Rep. Sessions to Accused Swindler: “I Love You and Believe in You”

Dallas congressman responds to newspaper report about email to embattled financier

Rep. Pete Sessions wrote an email to Texas financier Allen Stanford hours after the billionaire was accused of swindling investors: "I love you and believe in you," the Miami Herald reported Sunday.

The newspaper said the longtime Republican congressman from Dallas sent the email on Feb. 17, the same day the U.S. Securities and Exchange Commission accused Stanford of cheating investors out of $7 billion.

"If you want my ear/voice -- email," it said, according to the Herald. It was signed "Pete."

Stanford's financial empire, based in Antigua with offices in Houston, was nothing more than a massive Ponzi scheme, federal prosecutors said.

Stanford, who grew up in Mexia, Texas, was arrested by the FBI on June 18 and is awaiting trial on fraud charges.

The Herald did not report how it obtained the e-mail or how it verified its authenticity.

In a statement released late Monday, Sessions' press secretary, Emily Davis, stopped short of confirming that the congressman wrote the email but said, "Sessions believes that its contents resemble language he would use to communicate with a person in crisis to encourage right decisions and prevent further tragedy."

Davis said Stanford "had everyone fooled" and that Sessions has worked to recover investors' money.

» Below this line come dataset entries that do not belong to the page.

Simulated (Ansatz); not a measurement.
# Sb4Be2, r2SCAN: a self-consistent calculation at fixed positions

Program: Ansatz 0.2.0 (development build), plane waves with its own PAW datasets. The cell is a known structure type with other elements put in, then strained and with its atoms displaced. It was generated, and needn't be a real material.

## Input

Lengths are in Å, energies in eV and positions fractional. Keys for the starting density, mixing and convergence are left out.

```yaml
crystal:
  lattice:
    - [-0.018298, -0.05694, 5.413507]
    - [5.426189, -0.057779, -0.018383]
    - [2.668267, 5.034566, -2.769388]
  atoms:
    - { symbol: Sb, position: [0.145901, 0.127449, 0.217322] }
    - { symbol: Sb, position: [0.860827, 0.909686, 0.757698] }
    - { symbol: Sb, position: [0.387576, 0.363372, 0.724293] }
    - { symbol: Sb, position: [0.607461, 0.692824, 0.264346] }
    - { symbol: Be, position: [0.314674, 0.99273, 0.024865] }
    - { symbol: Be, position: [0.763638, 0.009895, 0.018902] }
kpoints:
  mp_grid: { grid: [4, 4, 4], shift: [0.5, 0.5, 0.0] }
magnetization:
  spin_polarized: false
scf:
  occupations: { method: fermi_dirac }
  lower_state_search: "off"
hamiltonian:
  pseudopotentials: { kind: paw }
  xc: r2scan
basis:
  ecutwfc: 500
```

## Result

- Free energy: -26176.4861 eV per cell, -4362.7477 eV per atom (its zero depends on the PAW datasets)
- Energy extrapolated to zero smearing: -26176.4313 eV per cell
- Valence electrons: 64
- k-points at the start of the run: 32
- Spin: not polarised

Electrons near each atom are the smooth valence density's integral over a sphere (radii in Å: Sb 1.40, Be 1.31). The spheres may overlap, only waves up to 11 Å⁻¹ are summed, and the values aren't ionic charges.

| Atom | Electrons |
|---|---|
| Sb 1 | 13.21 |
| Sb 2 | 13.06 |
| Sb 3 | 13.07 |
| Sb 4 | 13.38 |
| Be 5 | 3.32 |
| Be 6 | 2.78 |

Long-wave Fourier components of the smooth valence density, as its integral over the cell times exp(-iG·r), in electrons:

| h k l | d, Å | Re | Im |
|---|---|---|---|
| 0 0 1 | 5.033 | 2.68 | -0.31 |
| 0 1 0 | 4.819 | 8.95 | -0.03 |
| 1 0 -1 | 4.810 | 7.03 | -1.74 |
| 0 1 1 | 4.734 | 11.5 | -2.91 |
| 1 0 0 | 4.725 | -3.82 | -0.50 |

"The congressman maintains the position that Mr. Stanford should be prosecuted to the fullest extent of the law," the statement said.

After reports in February that Sessions had accepted $41,375 from Stanford since 2000, Davis denied the congressman knew the banker personally.

But a photo then surfaced of the two during a 2005 trip Sessions and several other lawmakers took to Antigua. The picture was originally published by the Antiguan government.

Sessions, chairman of the National Republican Congressional Committee, wasn't the only politician who accepted campaign donations from Stanford.

Campaign finance records show Stanford contributed heavily to both Democrats and Republicans.

Sen. John Cornyn, R-Texas, took $19,700, Sen. Kay Bailey Hutchison accepted $7,300, and Rep, Charlie Gonzalez, D-Texas, took $15,500, according to the Center for Responsive Politics, a campaign finance watchdog group.